When Henry was a child, something terrible happened in the woods behind his home, something so shocking he could only express his grief by drawing pictures of what he had witnessed. Eventually Henry’s mind blocked out the bad memories, but he continued to draw, often at night by the light of the moon.
Twenty years later, Henry makes his living by painting his disturbing works of art. He loves his wife and his son and life couldn’t be better… except there’s something not quite right about the old stone farmhouse his family now calls home. There’s something strange living in the cramped cellar, in the maze of pipes that feed the ancient steam boiler.
A winter storm is brewing and soon Henry will learn the true nature of the monster waiting for him down in the darkness. He will battle this demon and, in the process, he may discover what really happened when he was a child and why, in times of trouble, he thinks: I paint against the darkness.
But will Henry learn the truth in time to avoid the terrible fate awaiting him… or will the thing in the cellar get him and his family first?
Written as both a meditation on the art of creation and as an examination of the secret fears we all share, The Painted Darkness is a terrifying look at the true cost we pay when we run from our grief–and what happens when we’re finally forced to confront the monsters we know all too well.
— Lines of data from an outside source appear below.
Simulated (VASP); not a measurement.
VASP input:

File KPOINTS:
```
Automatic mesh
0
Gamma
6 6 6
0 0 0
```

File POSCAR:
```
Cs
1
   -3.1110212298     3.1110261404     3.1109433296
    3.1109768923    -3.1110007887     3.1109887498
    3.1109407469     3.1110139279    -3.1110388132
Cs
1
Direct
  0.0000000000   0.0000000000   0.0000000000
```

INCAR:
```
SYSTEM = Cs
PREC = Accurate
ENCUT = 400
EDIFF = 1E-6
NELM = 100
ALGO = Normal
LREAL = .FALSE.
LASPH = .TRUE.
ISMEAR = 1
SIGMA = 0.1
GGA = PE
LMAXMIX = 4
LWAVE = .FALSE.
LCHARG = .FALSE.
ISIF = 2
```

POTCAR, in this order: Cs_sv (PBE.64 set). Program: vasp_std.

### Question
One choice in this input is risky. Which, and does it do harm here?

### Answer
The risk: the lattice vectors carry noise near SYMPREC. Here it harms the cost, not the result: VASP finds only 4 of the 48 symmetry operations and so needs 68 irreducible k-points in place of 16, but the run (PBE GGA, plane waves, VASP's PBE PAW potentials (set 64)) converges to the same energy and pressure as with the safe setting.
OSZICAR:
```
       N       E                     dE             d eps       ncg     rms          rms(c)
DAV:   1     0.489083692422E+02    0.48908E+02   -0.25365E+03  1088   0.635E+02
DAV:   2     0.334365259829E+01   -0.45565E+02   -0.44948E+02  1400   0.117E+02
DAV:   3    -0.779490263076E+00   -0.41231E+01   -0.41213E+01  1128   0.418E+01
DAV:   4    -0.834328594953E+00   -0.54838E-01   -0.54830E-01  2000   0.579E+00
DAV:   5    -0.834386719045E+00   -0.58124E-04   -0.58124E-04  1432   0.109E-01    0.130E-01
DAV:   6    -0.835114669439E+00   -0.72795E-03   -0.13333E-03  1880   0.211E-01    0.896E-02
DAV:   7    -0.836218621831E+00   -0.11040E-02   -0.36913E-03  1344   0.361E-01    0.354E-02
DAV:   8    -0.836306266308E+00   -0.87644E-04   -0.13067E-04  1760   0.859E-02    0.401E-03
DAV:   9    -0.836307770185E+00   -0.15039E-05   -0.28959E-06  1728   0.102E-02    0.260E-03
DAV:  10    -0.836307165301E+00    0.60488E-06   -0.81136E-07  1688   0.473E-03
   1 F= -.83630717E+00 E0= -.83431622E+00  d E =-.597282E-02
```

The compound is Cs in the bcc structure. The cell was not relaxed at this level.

Okay, I’m going to be real here… I’m not entirely too sure what I read with this book. Lol. I chose this book purely for the fact that it was $2.99 at barnesandnoble.com. Not to mention the overview was pretty intriguing as well.
Brian Keene’s introduction into the book was kind of hilarious. He gives you his opinion on genre literature and what dictates art and what is entertainment.
They are written for and marketed to the masses as entertainment, and therefore, they are not art. Well, fuck that noise.
Honestly the best part of the whole book. Sorry Freeman. Now as far as the actual storyline… well just from reading the overview you know it is about facing your grief and what happens to one’s self when you let your imagination run wild to cover up a terrible loss. I honestly got really bored with it. Don’t get me wrong, it was written in a way to get you to understand what Henry thought to be real when he was a child and is blinded by the reality of what was hiding away in his mind as an adult.
The weirdest part was that it wasn’t actually numbered like it should have been. I’m assuming it was just my Ebook but when I looked to see what page I was on it would say 55 and then when I would turn the page, I would be on 63. Did that happen to anyone else?
Reading other customer’s reviews, I feel like I just wasn’t reading the same book as some of them. Some said that it was thrilling and suspenseful… when for me it was quite boring and I felt there could have been more. I don’t think I do so well when about 75% of the book is nothing but tiny details that you would think would relevant and it turns out to not be in any way. But everyone is different… and maybe I’m a bit dull… who knows. It could be that I like longer books and not novellas.
As of a couple of days ago, we the “admins” of Books & BFFs, have decided to put this little book club on the shelf for a couple months. With one admin having obligations to other authors in reading and reviewing their books and moving. Another just not having time to read any of the books we’ve picked because she teaches… and me, reading all books picked… with the exception of a couple, it just hasn’t been fair to all of us. So as of now, Books & BFFs will be dissolved until further notice. <– official sounding huh? We really wanted to keep this going but with too many obligations, we started to just lose track of everything. But when we are back on track and everyone is fully committed to it, we will try again!